24. 1962: Yankees over Giants
The Yankees managed to hold down Willie Mays, who hit just .250 with one RBI. Ralph Terry pitched a four-hit shutout in Game 7 to take MVP honors.
25. 1934: Cardinals over Tigers
The Cards are the kings of the seven-game World Series, having won eight of them (the Yankees are second with five). Brothers Dizzy and Daffy Dean won all four games for St. Louis.
26. 1979: Pirates over Orioles
Willie Stargell hit the trifecta in ’79: He won NL, NLCS and World Series MVP Award. “Pops” batted .400 with three homers in the Fall Classic and led the Pirates back from a 3-1 deficit.
27. 1947: Yankees over Dodgers
The key was Game 5, which the Yankees won, 2-1, behind a complete game from rookie Spec Shea and a Joe DiMaggio home run.
28. 1956: Yankees over Dodgers
This series is best remebered for Don Larsen’s perfect game in Game 5 and a classic Game 6, when Clem Labine pitched 10 shutout innings and Jackie Robinson had the walk-off single. But the Yankees finished off the Dodgers with a crushing 9-0 victory in Game 7.
29. 1952: Yankees over Dodgers
The Dodgers were trying to finally break the Yankees’ spell, and they loaded the bases in the seventh inning of Game 7, down two runs. With two outs, Jackie Robinson hit a blooper that seemed a sure hit, but second baseman Billy Martin made a lunging stab, ending Brooklyn’s hopes.

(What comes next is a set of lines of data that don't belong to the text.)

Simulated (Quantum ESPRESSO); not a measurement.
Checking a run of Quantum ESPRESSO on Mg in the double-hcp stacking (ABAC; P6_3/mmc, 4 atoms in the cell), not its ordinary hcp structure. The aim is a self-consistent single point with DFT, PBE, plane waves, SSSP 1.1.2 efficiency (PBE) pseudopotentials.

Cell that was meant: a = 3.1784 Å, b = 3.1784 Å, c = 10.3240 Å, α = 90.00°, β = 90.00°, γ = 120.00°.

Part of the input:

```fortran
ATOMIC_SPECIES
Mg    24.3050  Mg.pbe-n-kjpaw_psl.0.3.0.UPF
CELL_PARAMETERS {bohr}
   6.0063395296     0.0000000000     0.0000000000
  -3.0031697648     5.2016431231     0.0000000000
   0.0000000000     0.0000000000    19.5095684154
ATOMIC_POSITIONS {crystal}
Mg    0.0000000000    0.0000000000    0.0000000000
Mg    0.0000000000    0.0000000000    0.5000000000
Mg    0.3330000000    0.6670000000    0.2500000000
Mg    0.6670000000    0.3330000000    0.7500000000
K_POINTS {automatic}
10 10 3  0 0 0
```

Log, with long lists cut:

30. 1940: Reds over Tigers
Paul Derringer pitched brilliantly in Game 7, and Billy Myers plated the decisive run with a sacrifice fly in the seventh inning, as the Reds took what had otherwise been a pretty bland series.
31. 1967: Cardinals over Red Sox
Game 1 was close (Gibson pitched well and the Cards won, 2-1) but none of the others really were. Gibson won three games and his second World Series MVP Award.
32. 1985: Royals over Cardinals
It’s not great when a World Series is remembered almost entirely for a blown umpire call. Don Denkinger missed calling out Jorge Orta in the ninth inning of Game 6, forever changing baseball history. Royals fans insist that they would have won anyway and they have a point: St. Louis scored just 13 runs all series, the fewest ever for a team in a seven-game World Series.
33. 1955: Dodgers over Yankees
It wasn’t all that memorable after a good Game 1, but there was plenty of emotion when Johnny Podres pitched the Game 7 shutout to finally give the Dodgers a World Series title over the Yankees.
34. 1982: Cardinals over Brewers
The Brewers won Games 4 and 5 to put them just one victory away from their first championship. And the Crew briefly led in Game 7. But the Cardinals came right back to take the lead and added some insurance runs in the eighth to win a relatively spiceless series.
35. 1945: Tigers over Cubs
Game 6, which included a big Tigers comeback and the Cubs finally winning in the 12th on Stan Hack’s walk-off double, saved this from being the least-memorable seven-game series.
36. 1909: Pirates over Tigers
The first seven-game World Series was not really notable for much. Ty Cobb was held in check, hitting just .231, while fellow Hall of Famer Honus Wagner batted .333 and drove in six runs for the Bucs.
37. 1931: Cardinals over Athletics
There were no one-run games in this series. St. Louis’s Pepper Martin did have a spectacular showing, hitting .500 and scoring five runs.
38. 1968: Tigers over Cardinals
You would expect close games in the year of the pitcher, but there were none in this series. The Tigers won the final two games by a combined score of 17-2. Game 7 did seem to be shaping up into a classic duel between Gibson and Mickey Lolich, but the Tigers scored three in the seventh on four consecutive hits.
39. 1987: Twins over Cardinals
There were no extra-inning games. There were no one-run games. Game 7 was OK, but unmemorable for any non-Twins fan (the Minnesota faithful surely remember Dan Gladden’s run-scoring double in the eighth). The Twins also outscored the Cardinals, 38-26. This may rate as the least dramatic seven-game World Series, but at least it went the distance.